VideoSeeker: How Native Tool Invocation Fixes Instance-Level Video Agent Failures

Large vision-language models can caption a video or answer questions about what happened. They fail when you need frame-accurate object tracking, bounding boxes that follow a specific person through a crowd, or temporal slices that isolate a single event. The problem is not model capacity. It is the interface: text prompts are a lossy way to specify spatial coordinates and temporal windows.

VideoSeeker addresses this by giving the model native tool invocation. Instead of asking “where is the red car between 0:15 and 0:30,” the agent calls a detection primitive with frame indices and receives structured bounding-box data. The shift matters for surveillance pipelines, sports analytics, and compliance monitoring where instance-level precision determines whether the system works at all.

Why Text Prompts Break for Spatiotemporal Tasks

Text is ambiguous for spatial references. “The person on the left” depends on camera angle and changes frame to frame. “Around 0:20” might mean a three-second window or a single frame. Current LVLMs generate text responses that describe locations but cannot return structured coordinates or trigger follow-up perception calls.

The decoupling of perception and reasoning creates a second failure mode. The model reasons over a fixed set of visual features extracted at inference start. If the agent needs to zoom into a region or re-examine frames with different detection parameters, it has no mechanism to request new visual data. The reasoning loop is closed.

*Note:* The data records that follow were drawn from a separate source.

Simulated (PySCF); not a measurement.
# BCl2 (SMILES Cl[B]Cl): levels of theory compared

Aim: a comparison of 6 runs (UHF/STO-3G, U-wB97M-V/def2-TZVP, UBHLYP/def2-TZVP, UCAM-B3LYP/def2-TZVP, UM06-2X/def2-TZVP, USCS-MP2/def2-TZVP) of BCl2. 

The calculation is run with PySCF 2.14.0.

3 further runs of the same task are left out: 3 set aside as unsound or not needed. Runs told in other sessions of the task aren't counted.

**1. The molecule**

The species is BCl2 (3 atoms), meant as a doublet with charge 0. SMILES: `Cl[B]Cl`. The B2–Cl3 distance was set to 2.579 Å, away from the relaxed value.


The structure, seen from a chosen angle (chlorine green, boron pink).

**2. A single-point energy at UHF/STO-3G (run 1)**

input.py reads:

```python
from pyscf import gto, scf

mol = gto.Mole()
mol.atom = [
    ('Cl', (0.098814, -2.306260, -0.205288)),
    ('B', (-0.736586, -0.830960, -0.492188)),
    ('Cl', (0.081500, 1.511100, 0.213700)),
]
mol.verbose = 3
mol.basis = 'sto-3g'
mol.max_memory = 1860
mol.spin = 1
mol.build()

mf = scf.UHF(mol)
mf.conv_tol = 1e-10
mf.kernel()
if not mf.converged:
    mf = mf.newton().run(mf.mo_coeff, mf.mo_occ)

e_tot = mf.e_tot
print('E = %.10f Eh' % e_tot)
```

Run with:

VideoSeeker internalizes tool calling so the model can:

Invoke detection tools mid-inference to retrieve bounding boxes or segmentation masks
Request frame subsets or temporal slices on demand
Chain tool outputs (detect object, track across frames, extract region features)

This is not a wrapper script that parses text and calls APIs. The model learns when to emit tool-call tokens instead of text tokens, and the training loop includes supervision on tool invocation correctness.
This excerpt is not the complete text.